This is an archive of the discontinued LLVM Phabricator instance.

[ThinLTO][MC] Use conditional assignments for promotion aliases
ClosedPublic

Authored by samitolvanen on Nov 10 2021, 2:12 PM.

Details

Summary

Inline assembly refererences to static functions with ThinLTO+CFI were
fixed in D104058 by creating aliases for promoted functions. Creating
the aliases unconditionally resulted in an unexpected size increase in
a Chrome helper binary:

https://bugs.chromium.org/p/chromium/issues/detail?id=1261715

This is caused by the compiler being unable to drop unused code now
referenced by the alias in module-level inline assembly. This change
adds a .set_conditional assembly extension, which emits an assignment
only if the target symbol is also emitted, avoiding phantom references
to functions that could have otherwise been dropped.

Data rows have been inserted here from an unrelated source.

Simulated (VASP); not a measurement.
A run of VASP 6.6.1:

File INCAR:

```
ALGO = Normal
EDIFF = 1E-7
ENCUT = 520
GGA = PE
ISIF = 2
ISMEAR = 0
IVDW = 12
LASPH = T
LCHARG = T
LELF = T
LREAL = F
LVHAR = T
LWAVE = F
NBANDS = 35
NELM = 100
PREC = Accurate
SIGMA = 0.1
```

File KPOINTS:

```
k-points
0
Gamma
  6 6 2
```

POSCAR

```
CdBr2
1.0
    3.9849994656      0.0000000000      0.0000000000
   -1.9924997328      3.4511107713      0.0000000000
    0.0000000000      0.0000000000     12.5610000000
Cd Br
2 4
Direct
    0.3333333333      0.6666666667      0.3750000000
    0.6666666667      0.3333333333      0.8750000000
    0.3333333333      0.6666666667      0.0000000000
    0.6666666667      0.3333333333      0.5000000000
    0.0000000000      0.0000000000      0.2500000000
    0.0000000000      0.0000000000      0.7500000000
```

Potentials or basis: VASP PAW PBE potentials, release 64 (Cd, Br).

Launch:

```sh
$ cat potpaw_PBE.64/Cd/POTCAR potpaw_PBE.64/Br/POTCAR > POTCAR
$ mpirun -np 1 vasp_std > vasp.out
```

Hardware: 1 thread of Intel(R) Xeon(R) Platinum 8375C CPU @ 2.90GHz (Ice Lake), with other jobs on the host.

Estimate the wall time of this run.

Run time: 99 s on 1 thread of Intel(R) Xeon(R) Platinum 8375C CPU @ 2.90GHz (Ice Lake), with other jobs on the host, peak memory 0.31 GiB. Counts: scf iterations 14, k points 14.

This is an alternative to the solution proposed in D112761.

Diff Detail

Event Timeline

samitolvanen created this revision.Nov 10 2021, 2:12 PM
samitolvanen requested review of this revision.Nov 10 2021, 2:12 PM
Herald added a project: Restricted Project. · View Herald TranscriptNov 10 2021, 2:12 PM

Here's an alternative solution to the code bloat problem caused by promotion aliases, based on pcc's suggestion. This works with the kernel and nacl_helper size is back to normal in Chrome. Please let me know if you see issues with this approach.

llvm/include/llvm/MC/MCStreamer.h
241

In general, a mapping of any key type to a boolean is a degenerate case of using a set.

ie. here, we have a mapping from string -> bool. The same could be accomplished by simply using a set of strings; lack of appearance in the set corresponds to false in the mapping.

Either the key exists in the set, or it doesn't. Unless you mean to track three states (true, false, not in mapping/set)?

https://llvm.org/docs/ProgrammersManual.html#llvm-adt-stringset-h

llvm/lib/MC/MCParser/AsmParser.cpp
2971–2972

should the check on NoDeadStrip occur regardless of Cond?

llvm/lib/MC/MCStreamer.cpp
450–457

Looks like:

StringRef Target = cast<MCSymbolRefExpr>(*Value).getSymbol().getName();

might DRY up this code further?

Addressed Nick's comments: Switched to StringSet, preserved MCSA_NoDeadStrip, made the code more DRY.

samitolvanen marked 3 inline comments as done.Nov 16 2021, 2:41 PM
llvm/lib/MC/MCParser/AsmParser.cpp
2971–2972

I meant:

if (Cond) {
  if (Value->getKind() != MCExpr::SymbolRef)
    return Error(ExprLoc, "expected identifier");

  Out.emitConditionalAssignment(Sym, Value);
} else
  Out.emitAssignment(Sym, Value);
if (NoDeadStrip)
  Out.emitSymbolAttribute(Sym, MCSA_NoDeadStrip);

Rather than plumb the MCSymbolAttr through emitConditionalAssignment only to then call emitSymbolAttribute anyways.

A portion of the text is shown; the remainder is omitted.